In Harlem and in other cities, women artists, writers, and hostesses
helped to define the Renaissance, playing major roles in creating,
supporting, and promoting African-American arts and letters. Women
of this period were especially important in building centers of
the New Negro Movement outside of New York City, because women were
more likely than men to be tied to home and family by obligation,
social mores, or economic dependence, and so were often unable to
find their way to Harlem. Georgia
Douglas Johnson, for example, a wife and mother as well
as a poet, hosted a Saturday evening salon in her Washington home
that was, for several decades, a regular meeting place for African-American
writers. Fiction writer Marita
Bonner grew up in Boston, worked as a schoolteacher in Washington,
and married and raised a family in Chicago. Artist Mary
Bell spent the 1920s working as a domestic servant in
Boston.
Eslanda Robeson, writer and wife
of entertainer Paul Robeson, acted as her husbands agent and
manager and so followed his career from Harlem to London and Switzerland.

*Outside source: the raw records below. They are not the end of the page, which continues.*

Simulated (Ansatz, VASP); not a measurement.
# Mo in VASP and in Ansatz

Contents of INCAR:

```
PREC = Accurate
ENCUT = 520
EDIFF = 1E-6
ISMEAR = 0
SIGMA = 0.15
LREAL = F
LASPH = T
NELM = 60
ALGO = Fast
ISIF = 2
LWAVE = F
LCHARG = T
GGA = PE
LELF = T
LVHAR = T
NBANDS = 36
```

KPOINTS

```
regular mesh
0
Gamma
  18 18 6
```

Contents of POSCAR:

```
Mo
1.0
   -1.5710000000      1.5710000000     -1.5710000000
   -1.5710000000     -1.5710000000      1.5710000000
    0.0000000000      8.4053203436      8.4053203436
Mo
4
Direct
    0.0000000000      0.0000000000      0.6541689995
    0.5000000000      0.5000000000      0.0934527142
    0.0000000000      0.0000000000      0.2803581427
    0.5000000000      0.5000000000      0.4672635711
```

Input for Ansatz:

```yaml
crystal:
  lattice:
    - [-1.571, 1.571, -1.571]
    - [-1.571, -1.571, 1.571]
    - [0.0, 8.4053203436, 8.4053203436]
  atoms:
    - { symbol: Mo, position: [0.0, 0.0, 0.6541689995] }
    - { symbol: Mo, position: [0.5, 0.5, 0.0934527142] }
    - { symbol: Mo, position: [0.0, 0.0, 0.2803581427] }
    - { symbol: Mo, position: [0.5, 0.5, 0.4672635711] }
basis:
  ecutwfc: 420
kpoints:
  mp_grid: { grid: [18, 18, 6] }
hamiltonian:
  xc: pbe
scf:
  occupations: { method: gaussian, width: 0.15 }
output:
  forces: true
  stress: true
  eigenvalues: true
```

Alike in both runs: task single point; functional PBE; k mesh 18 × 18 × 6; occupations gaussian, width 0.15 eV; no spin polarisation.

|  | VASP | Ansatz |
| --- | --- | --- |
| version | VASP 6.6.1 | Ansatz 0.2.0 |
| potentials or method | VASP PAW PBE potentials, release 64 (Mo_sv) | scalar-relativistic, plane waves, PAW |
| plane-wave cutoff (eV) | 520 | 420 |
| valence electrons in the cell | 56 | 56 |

Of course, many women artists and thinkers did join the artistic
and intellectual community in Harlem. Augusta
Savage, perhaps the most important sculptor of the Renaissance,
moved to Harlem from Florida in 1922. Writer and anthropologist
Zora
Neale Hurston also relocated from Florida to New York;
sponsored by Charlotte
Osgood Mason, a wealthy white patron, Hurston
was to spend nearly as much time on research trips in the American
South, Haiti, and Jamaica as she did in Harlem. Novelist Nella
Larsen and Jessie
Redmon Fauset, literary editor of The Crisis,
were both central figures of the 1920s Harlem literary scene. Singer
and actress
Ethel Waters became a star in Harlems
popular clubs and on Broadway in the late 1920s. Heiress ALelia
Walker was perhaps Harlems most celebrated hostess
of the day, entertaining the African-American elite along with influential
whites and even European royalty in her Harlem mansion at 108-110
West 136th Street. Grace
Nail Johnson, wife of writer and civil-rights activist
James Weldon Johnson, was a hostess in her own right, referred to
by many as the grand dame of Harlem.